At my old school I did not have one single true freind at all. Ok? Emilee Jessca b Jessica h. Clint and zoe...none ok the only friend I might consider real friends from there would be Nick and lisa. When I had moved to walland to get away from all the drama I didn't want to have to deal with, they threw a small party with a banner and a list...now This is immature and down right ignorant. everyone of them signed it. I had said I forgave them but I remembered something else my boyfriend dated me and his Ex at the same time...how did this happen? you may be asking...I'll fucking tell you what happened. His ex girlfriend called me saying my maturity was just an act i was pretending and that she wasnt going to let him go. Well She then had the audacity to ask "can we share him?" I never said yes if anything I said no. I go to school the next day and find out he's going out with both of us. That is a cut that will take many fucking years to heal.

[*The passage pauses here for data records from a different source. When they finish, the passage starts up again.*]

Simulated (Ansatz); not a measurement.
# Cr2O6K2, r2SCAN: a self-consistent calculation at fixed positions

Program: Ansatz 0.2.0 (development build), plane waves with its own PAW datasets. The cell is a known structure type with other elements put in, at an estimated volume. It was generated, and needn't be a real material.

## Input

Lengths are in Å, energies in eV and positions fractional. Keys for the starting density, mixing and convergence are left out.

here's some other things he has done. Sometime in fall he told me over the phone he didnt know what it was but he always will go back to his ex, thats another cut. Valentines day, He sent me 2 things I was going to tell him thank you, I got ahold of him and he said he couldnt talk. I asked why he said his ex was over, theres a slap in the face. THEN JUST last night he tells me I remind him of his ex. That was the last straw he had promised he wouldnt hurt me gaina last night he broke that promise. I hung up on him then 4 hours later I called back and broke up with him. I told him if he finds proof that he really loves me then I'll rethink what I have done, but until then he needs to look. now Everyone from my old school tells me I'm a horrible person a creature that shouldnt exist ect. well let me say something ok my mom has MS she is slowly dying...It breaks me everyday I look at her I have nightmares I can't sleep I wont sleep. I'm trying to help keep her alive cause she wont take her meds unless you make her. I have taken up things I wouldnt normally do I drink more than I use to I smoke whatever I can get my hands on I don't have a preference, I get high when I can to try and ease the pain a bit. Not to long ago I was at sandras house tasha came to me crying, I asked what was wrong she told me her mom kicked her out she had nowhere to go. I asked her to come with me, I asked my mom if she could stay with us, my mom siad yes as long as she goes by the same rules I do (and yes my mom knows we smoke) then everything fine. I go with tasha all the time to her house with her to make sure her mom doesnt hit her and I know that if her mom does hither in front of me I'm calling th cops with out a second thought in my head. Now you tell me, if I was truly horrible then why would I go out of my way to help someone?
billy, I do still love you but you have to find the proof that you love me too, only then will I'll undo everything. I forgive but I do not forget.